Re: Religion and Inner States

Jim Bell (70672.1241@CompuServe.COM)
21 Jan 97 12:08:36 EST

Glenn writes:

<<What about the evidence for a Shaman's cape found in a Neanderthal grave?>>

Oh, you mean the evidence that you once said had a body underneath it? But
when we looked, turned out only to be these leopard bones? Bones which two
guys say "suggests" it was worn as a "costume" (gosh, those guys must be GOOD.
To figure out it was a costume and not a blanket or just a dead animal!)

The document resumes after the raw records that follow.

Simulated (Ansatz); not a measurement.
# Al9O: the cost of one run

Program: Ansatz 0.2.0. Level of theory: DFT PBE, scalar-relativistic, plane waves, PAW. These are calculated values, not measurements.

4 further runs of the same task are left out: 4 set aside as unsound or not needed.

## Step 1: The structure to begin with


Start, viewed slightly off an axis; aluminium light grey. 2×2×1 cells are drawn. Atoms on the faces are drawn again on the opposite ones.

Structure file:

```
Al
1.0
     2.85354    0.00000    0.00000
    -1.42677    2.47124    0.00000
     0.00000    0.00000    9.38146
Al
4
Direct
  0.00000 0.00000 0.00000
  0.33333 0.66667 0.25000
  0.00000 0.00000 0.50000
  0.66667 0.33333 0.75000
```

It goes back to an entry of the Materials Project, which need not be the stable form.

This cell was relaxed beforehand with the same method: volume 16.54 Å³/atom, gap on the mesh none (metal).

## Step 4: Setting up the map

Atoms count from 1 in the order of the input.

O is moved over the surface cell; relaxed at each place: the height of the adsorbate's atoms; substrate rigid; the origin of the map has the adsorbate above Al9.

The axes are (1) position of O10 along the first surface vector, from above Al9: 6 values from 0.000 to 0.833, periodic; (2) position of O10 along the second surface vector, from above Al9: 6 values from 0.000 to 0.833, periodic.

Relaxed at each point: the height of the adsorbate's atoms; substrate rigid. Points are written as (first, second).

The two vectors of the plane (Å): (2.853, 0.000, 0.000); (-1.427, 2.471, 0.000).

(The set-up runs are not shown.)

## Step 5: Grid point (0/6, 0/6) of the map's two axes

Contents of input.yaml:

So, yes, what ABOUT that "evidence"? It only proves my point. Where you have
an extremely weak, singular set of bones that "suggests" several
possibilities, I have a sudden, recent explosion of unambiguous shaman-art.

You really want to go before Judge Judy with this?

<<Jim, There is very little distinction between what Neanderthal man did and
what middle Aurignacian man did.>>

The real question I raised with you is the qualitative difference between the
Upper Paleolithic and its precursors. What do you think of this from your
friend Mr. Shreeve [p. 270]:

"No amount of precedent-pointing can explain the astonishing increase in the
sheer volume of culture in the Upper Paleolithic and what that increase
relfects in the lives of people. A handful of pierced teeth and beads have
indeed been found in several late Neandertal sites. But what connection do
these isolated curiosities have to the torrent of personal ornaments showered
across France and Germany in the Aurignacian, right at the beginning of the
Upper Paleolithic? How can they explain the ornamental munificence of Sunghir,
a grave site near Moscow about the same age as Dolni Vestonice, where the
bodies of three people were festooned with doezens of bracelets, necklaces,
painted pendants, and TEN THOUSAND ivory beads? According to Randy White, an
archaeologist at New York University, each of those beads took about an hour
to make. That equals ten thousand hours of labor, all to decorate three
corpses and lay them in the ground. The Neandertals buried their dead, but
they did not devote much time and attention to the act. Sunghir does not
represent a little more of the same. IT IS A DIFFERENT QUALITY OF CULTURE
ALTOGETHER." [My emphasis]

I agree with Shreeve and disagree with you about the qualitative difference.